Wednesday, August 29, 2012

Twelve White Stones

In "Ill Seen Ill Said," twelve white stones surround an old woman. The stones never visibly move, but are always near, wherever the woman goes. The woman moves around the stones uneasily, as if unsure of their intent.

Do the stones suggest the past, like old trunks in an attic? Or are the stones, like circling vultures, a reminder of death?

Sunday, August 26, 2012

Who's Company?

"Company" has three main characters: a man, a voice, and a "cantankerous other," indicated by use of the first, second, and third person, respectively. The man is still or moves, all while in a space that is usually dark but sometimes light. The voice is heard by the man, who knows little about the voice's identity or purpose. Sometimes it seems that the voice is directed at the man, and periodically the voice narrates memories. Meanwhile, the cantankerous other narrates events pertaining to the man and the voice.

Who is the eponymous company, and whom is the company visiting?

It seems that in "Company" there is only one individual, the man, and that the man hosts the company. The man's thoughts about himself constitute the voice. The man's awareness of himself—of both his physical self and his mind—is the cantankerous other. This other is an observer, but it is also called the divisor. The is because this other devises the others—it, as awareness, creates the man and his thoughts, or rather, it splits them apart from each other and it itself. By devising these aspects of the individual, the individual as a cohesive whole, a single existence, is destroyed. Creating company renders the self alone.

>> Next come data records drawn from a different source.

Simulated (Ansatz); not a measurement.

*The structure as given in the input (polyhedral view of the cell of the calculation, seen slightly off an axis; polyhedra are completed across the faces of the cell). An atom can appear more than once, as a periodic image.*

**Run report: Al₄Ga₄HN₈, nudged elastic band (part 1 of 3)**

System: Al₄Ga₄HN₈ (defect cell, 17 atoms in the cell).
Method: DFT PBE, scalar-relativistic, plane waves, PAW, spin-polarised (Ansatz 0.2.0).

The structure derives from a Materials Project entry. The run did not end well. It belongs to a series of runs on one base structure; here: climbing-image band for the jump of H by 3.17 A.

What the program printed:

Wednesday, August 22, 2012

"Consciousness on the Stage"

As the actress in this video says, Beckett puts consciousness on the stage. In other words, the substance of his work is consciousness. Not I confronts the reader (or watcher/listener) with the consciousness of another person.

To actively read such a work, I feel forced to try thinking the words that I'm reading. This is possible because the feelings, senses, and ideas about which Mouth speaks are so boiled down. So when I read or hear "what to try . . . no matter . . . keep on," I think of instances in my own life in which I've responded to uncertainty with simple trying, without knowing why I'm trying (often, Beckett hints at the idea that life is uncertainty and that people have no choice but to move forward blindly). Maybe Beckett wants his character's consciousnesses to be the reader's experience.

The monologue in Not I is a brief excerpt of a mind that seems to stretch out of the past and into the future (implied by Mouth's fading in and out, as well as repeated use of the word "stream" in reference to the words being spoken). Hearing the words that flow through Mouth reminds me of Buddha's metaphor of the river as life. But if in Buddhism awareness of this stream of life can be freeing, the minds of Beckett's characters seem like prisons (imagery of white domes (skulls) or other cramped, but dark, places (as in Company) abound). There's also a sense that the stream of words and thoughts pouring out of Mouth don't belong to Mouth's owner, but are rather something outside of that person. To try to confirm this, characters interact with their environments (internal and external), making observations and asking questions. The title - Not I - implies an answer. One's identity is not the sum of these words. Then what is it?

Miscellaneous: Belacqua's namesake is a soul (himself based on a friend of Dante) held in the Ante-Purgatory of Dante's Purgatorio and characterized by laziness and an interest in food.